In this presentation, Jessica Haba and Bonnie Whitehouse will discuss their work of curating and describing LGBT audiovisual collections housed at the Lesbian Herstory Archives. They will discuss representing collections online, employing metadata standards, and addressing culturally sensitive topics.
Within this project, the curatorial team took on various responsibilities, such as content organization, background research, and summarization, in order to curate audiovisual files from multiple donors into comprehensive collections. As a team, we focused on the ethical, contextual, and descriptive elements of the files to provide unbiased descriptors to future users without ignoring the potential offensive content held within. Our experiences have taught us that it is the responsibility of curation to pay homage to the activists, artists, and thinkers who came before us. It is only through working together with digitization and metadata that we can increase the discoverability of marginal histories and truly curate collections that put humanity and conscientiousness at the forefront.

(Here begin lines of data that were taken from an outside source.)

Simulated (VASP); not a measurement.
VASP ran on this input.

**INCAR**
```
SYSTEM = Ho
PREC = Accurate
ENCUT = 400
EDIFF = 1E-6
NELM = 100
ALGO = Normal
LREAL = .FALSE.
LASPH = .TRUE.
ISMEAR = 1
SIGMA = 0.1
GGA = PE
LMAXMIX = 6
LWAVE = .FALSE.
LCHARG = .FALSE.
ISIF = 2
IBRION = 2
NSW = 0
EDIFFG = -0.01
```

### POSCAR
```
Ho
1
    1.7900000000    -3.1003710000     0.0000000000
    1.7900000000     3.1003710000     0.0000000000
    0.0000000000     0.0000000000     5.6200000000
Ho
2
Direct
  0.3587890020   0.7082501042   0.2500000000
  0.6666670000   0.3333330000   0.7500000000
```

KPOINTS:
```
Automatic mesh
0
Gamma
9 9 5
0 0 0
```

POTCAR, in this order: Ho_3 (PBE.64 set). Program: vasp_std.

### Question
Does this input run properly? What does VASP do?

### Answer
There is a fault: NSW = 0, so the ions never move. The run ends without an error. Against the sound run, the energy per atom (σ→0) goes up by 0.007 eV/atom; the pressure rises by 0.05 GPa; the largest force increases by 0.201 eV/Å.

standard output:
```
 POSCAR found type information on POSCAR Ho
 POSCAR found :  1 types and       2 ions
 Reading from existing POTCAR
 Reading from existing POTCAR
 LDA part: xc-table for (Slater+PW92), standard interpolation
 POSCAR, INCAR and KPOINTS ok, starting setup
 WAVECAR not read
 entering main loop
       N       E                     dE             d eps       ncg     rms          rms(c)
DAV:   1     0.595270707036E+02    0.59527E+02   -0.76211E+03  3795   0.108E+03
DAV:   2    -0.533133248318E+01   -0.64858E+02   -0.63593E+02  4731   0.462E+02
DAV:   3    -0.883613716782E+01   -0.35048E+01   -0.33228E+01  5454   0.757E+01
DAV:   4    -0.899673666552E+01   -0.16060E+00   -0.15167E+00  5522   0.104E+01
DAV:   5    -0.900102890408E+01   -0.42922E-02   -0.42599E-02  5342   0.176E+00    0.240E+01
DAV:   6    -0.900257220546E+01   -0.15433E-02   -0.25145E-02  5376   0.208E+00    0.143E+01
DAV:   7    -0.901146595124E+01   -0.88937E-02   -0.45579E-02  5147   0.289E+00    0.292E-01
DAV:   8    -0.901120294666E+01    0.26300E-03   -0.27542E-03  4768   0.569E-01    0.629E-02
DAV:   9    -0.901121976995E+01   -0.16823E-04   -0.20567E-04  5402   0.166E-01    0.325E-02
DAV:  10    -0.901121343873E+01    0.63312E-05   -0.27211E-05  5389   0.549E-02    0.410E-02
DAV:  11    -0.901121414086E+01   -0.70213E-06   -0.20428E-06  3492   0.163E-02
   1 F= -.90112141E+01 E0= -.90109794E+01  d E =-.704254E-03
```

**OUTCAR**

For this project, the choices made about the language and structure of the metadata were informed by the content and medium of the collection itself, as well as discussions with the larger INFO 665 class, and the mission statement of the Lesbian Herstory Archive. Gathering metadata required involvement and action at each step of digitization and curation to ensure that any information discovered in those processes could be made available to the user as metadata to add context to the digitized item itself. Our experience supports the idea that metadata is not something that is assigned to an archival collection, but something that lives inside the collection and can be brought forward to aid in discoverability.